In this dispatch, Portuguese translator Kim M. Hastings weighs in on her translation of Lúcia Bettencourt's story “Borges's Secretary” from the October 2010 issue of the magazine. You can read the original story here.
Not long after I translated “Borges’s Secretary,” I received a handwritten note thanking me for sharing the work and remarking, “it never seems to read like a translation.” What happier line for a translator to hear, especially as it came from Alberto Manguel, celebrated writer, translator, and one-time assistant to Borges (not his secretary, in the end, but something even more intimate, his reader, Borges’s access to books he could no longer read himself but had to have read to him).
Translation, of course, involves re-creating a work in another language. Often the act implies that there is an “original” preexisting text, against which the later or subsequent version may be measured or judged. Borges translated into Spanish works by Poe, Kafka, Melville, Whitman, Woolf, and Faulkner, among others, and critically analyzed side-by-side translations of Homer into English and the Thousand and One Nights into multiple languages. It was his steadfast belief, however, that translation, as a recombination of elements, is in no way inferior or subordinate to its “precursor.” A translation can—indeed, often should—stand on its own, and may well supplant or surpass what came before just as it enhances the earlier “draft.”
The title character of Lúcia Bettencourt’s story is also a kind of translator, a subversive scribe, as she usurps her employer’s voice and reshapes the words he dictates, making them her own even as they remain recognizably his. As the fictional Borges concedes with a mix of pleasure and horror: “The story was mine but I had never written it . . . The style was so close to mine that even I had difficulty detecting the differences.” As Lúcia noted during one of our joint readings of “Borges’s Secretary” (and I again translate her words, uttered in Portuguese at the time): “Every writer is necessarily blind, in the Tiresian sense of the word, vision turned inward . . .” Her nameless secretary becomes the ideal reader, the one quite literally bringing Borges’s compositions to life: “I recognized my idea, a grain of an idea I had pitched to my secretary, . . . that grain had been transformed into a seed that had sprouted and grown into a lush and leafy tree.” It is she who ensures that his words come out, see the light of day, “go do battle” as published works, and reach the audience for whom they were intended.
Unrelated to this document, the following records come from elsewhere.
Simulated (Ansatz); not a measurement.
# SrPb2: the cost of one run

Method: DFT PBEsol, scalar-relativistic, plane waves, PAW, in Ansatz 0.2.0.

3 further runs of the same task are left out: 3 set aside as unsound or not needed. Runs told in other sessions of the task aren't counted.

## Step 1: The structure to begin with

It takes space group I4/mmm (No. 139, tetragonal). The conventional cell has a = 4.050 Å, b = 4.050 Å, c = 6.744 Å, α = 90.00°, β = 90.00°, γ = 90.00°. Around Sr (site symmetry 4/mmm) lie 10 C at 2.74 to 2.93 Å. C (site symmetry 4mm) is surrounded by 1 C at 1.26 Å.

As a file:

Lúcia, as creator of “Borges’s Secretary,” must also be considered a translator, as she too reinvents and rewrites Borges: “I am Borges, the great Borges, loved and renowned, admired.” In imagining herself in this role, she questions the very notions of authorship and authority, of originality, while reiterating the impossibility of writing as setting down or fixing language in some perfect, permanent, invariable form. Collaboration and reconfiguration, both implicit in translation, sustain literary composition and perpetuate intertextual conversation. Together they allow us to shape and articulate our understanding of the world around us.
What then of my task as translator? In rendering Lúcia’s story, crafted in Portuguese, into English, I entered a labyrinth of sorts, translating a translation about a translator. But the text, in this sense, offers infinite possibilities of interpretation, even more readings than there are readers since each time we return to a text, we approach it from a new and different perspective. My translation is one among many. Indeed, so much so that within the same week of its appearance in Words Without Borders, an Egyptian poet came along and rewrote my version. His is in Arabic, the language in which the endless, authorless Thousand and One Nights, which Borges read and reread and translated in his own way, were said to have first been put down on paper.